Just when you thought the Enron scandal was all in the past, three more participants in the massive fraud entered guilty pleas. A trio of former employees of the British bank National Westminster Bank Plc (Nat West) have pleaded guilty to a charge of wire fraud in connection with a secret investment with former executives of the Enron Corp., including former Enron Chief Financial Officer Andrew Fastow.
The former bankers had originally pleaded not guilty and were set to go on trial in January.
The individuals, David Bermingham, Giles Darby and Gary Mulgrew, each pleaded guilty to one count of wire fraud. They each agreed to a 37-month prison sentence and to repay about $7.3 million to the Royal Bank of Scotland, the successor bank to Nat West.
Their plight has received a fair amount of attention over the past two years, as the U.S. government tried to extradite the former executives from the U.K. But in July 2006, the three one-time bankers exhausted their efforts to fight extradition to the U.S., and were flown to Texas to face the fraud charges. The British House of Lords had earlier refused to hear their case after they lost an appeal to the British High Court.
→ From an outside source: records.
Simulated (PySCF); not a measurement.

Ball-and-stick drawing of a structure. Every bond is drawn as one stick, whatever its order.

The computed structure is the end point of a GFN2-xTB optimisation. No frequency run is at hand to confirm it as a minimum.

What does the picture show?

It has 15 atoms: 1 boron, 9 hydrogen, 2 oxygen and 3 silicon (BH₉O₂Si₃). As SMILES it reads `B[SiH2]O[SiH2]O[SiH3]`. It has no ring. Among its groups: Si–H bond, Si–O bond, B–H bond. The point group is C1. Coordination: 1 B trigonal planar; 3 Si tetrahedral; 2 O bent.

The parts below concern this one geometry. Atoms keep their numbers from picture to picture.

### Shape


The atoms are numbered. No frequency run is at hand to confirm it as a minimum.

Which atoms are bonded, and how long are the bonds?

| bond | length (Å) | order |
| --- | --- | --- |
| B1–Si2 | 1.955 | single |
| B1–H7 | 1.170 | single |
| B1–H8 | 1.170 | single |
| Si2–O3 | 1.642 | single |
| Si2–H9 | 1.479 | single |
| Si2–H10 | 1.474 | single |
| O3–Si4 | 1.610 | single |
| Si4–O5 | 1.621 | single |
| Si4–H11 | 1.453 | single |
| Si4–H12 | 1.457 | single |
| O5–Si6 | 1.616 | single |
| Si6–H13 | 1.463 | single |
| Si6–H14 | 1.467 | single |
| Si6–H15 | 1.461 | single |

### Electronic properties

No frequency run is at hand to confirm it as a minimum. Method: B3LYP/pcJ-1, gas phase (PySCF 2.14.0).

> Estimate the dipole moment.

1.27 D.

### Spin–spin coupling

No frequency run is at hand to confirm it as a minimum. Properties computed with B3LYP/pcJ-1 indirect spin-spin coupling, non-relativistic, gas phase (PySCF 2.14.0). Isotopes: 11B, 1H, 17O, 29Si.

The former bank officers admitted secretly investing with Fastow and Michael Kopper, Enron’s former managing director of global finance, in a shell company dubbed Southampton L.P. Southhampton was an entity that Fastow created for the purpose of purchasing an asset the three defendants were selling on behalf of Nat West, according to a statement from Assistant Attorney General Alice S. Fisher. The trio invested a total of $250,000 in Southampton to gain an ownership interest in the company that they were charged with selling for Nat West.
The bankers were accused of concealing their scheme from Nat West through a series of financial transactions, including the use of options and off-shore entities, according to Fisher. In May 2000, within weeks of their investment, Bermingham, Darby and Mulgrew each received approximately $2.83 million. Kopper, Fastow and others received a total of approximately $12.3 million for their part in the scheme.
According to the Justice Department, the scheme worked like this: Kopper and Fastow bought the asset from Nat West for $1 million, and then liquidating the company to Enron for $20 million. The $19 million difference was then split among Fastow, Kopper, the three former Nat West bankers, and others. “These three defendants admitted today that they defrauded Nat West by entering into a secret and illegal deal with officers from Enron — a deal that yielded millions in profits for them personally at the expense of their employer,” said Fisher.
“Today’s guilty pleas demonstrate that the extent of the fraud at Enron went well beyond U.S. borders,” added Assistant Director Kenneth Kaiser, FBI Criminal Investigative Division.
As part of plea deals with the defendants, prosecutors have agreed to advise the Department of Justice’s Office of Enforcement Operations that they support the defendants’ application to the international prisoner transfer program, to serve some of the sentence in the United Kingdom. Charges against the three former British bankers were initially brought in July 2002 by the DoJ’s Enron Task Force. Remaining Enron Task Force cases are now being handled by the Fraud Section of the Criminal Division.
In November 2001, erstwhile energy-trading high-flier Enron Corp, collapsed into bankruptcy. Subsequent investigations led to fraud convictions of several senior company officers, including Fastow, former CEO Jeffrey Skilling, and one-time chairman the late Kenneth Lay. Enron’s failure also led to the shuttering of Arthur Anderson, the once-venerable accounting firm that was Enron’s auditor.
In October of this year, Enron Creditors Recovery Corp. announced a $1.7 billion payout to Enron creditors, the group’s eighteenth distribution since November 2004. In total, Enron creditors have recovered more than $13 billion through the bankruptcy process.